Baidu’s Multimodal Model ERNIE-ViL Achieves SOTA on 5 Tasks and Tops Visual Commonsense Reasoning Challenge


Back to list




“How did person2 in the image above get the money that’s in front of her? And how did you justify your answer?”


With one glance at an image, humans can effortlessly reason what’s happening and explain why: two women sitting by the street playing instruments to busk for money. The task, however, is a relatively difficult challenge for today’s computer systems.


A dataset built by the University of Washington and the Allen Institute for Artificial Intelligence known as Visual Commonsense Reasoning (VCR), is collecting 290K visual question-answering problems of this type, aiming to test AI’s commonsense understanding capability. The best AI system could only score 66.8 compared to human performance of 85.


We are proud to introduce ERNIE-ViL, a knowledge-enhanced approach to learn joint representations of vision and language. To our best knowledge, ERNIE-ViL is the first model introducing structure knowledge to enhance vision-language pre-training. After fine-tuning ERNIE-ViL, the model ranked first on the VCR leaderboard with an absolute improvement of 3.7% and achieved state-of-the-art performance on five vision-language downstream tasks.

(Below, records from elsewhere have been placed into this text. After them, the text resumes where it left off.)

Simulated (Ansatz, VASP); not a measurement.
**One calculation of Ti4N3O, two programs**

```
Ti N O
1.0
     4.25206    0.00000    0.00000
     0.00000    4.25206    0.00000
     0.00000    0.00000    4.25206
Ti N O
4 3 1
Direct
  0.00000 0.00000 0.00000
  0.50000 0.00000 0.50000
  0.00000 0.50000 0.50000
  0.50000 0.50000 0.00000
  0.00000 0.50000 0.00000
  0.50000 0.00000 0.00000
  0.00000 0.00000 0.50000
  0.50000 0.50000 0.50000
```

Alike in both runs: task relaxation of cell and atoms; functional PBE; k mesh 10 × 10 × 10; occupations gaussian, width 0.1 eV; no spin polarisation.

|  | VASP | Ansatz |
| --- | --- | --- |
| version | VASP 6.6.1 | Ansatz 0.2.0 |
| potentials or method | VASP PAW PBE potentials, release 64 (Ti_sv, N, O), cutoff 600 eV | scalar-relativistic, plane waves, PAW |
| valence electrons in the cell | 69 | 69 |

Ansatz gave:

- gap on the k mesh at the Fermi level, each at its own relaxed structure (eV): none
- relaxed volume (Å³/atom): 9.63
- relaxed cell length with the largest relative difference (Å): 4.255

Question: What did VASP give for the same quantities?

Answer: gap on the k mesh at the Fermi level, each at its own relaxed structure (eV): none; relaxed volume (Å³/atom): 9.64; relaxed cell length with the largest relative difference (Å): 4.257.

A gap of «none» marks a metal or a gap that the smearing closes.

You can read the ERNIE-ViL paper on arXiv. The model is implemented using Baidu’s deep learning platform PaddlePaddle. The code will soon be available on GitHub.


Why is visual understanding so important?


Visual understanding lays the foundation for computer systems to physically interact in everyday scenes.


In 1966, one of the greatest AI pioneers, Marvin Minsky, asked his graduate student to spend the "summer linking a camera to a computer and getting the computer to describe what it saw." For the past half-century, AI researchers have made visual understanding – a capability of understanding and reasoning the world from a scene – something of a holy grail. 


Visual understanding goes well beyond merely recognizing and labeling objects. Researchers have spent years studying algorithms necessary for a system to understand visual content and express that understanding with languages.


The steady progress achieved in natural language processing (NLP), thanks to pre-training models like Google's BERT and Baidu's ERNIE, has motivated researchers to apply pre-training methods to learn joint representations of image content and natural language.


Existing vision-language models learn joint representations through visual grounding tasks on large image-text datasets, but they lack the capability of capturing detailed semantic information, such as objects, attributes, and relationships between objects.


When humans describe the scene from the image below, they tend to lock their eyes on important properties. For example, they focus on objects like a car, person, cat, or house and the attributes of those objects such as "the cat is white" or " the car is brown." They also create semantic relationships between objects like "the cat on top of the car," or "the car in front of the house," etc.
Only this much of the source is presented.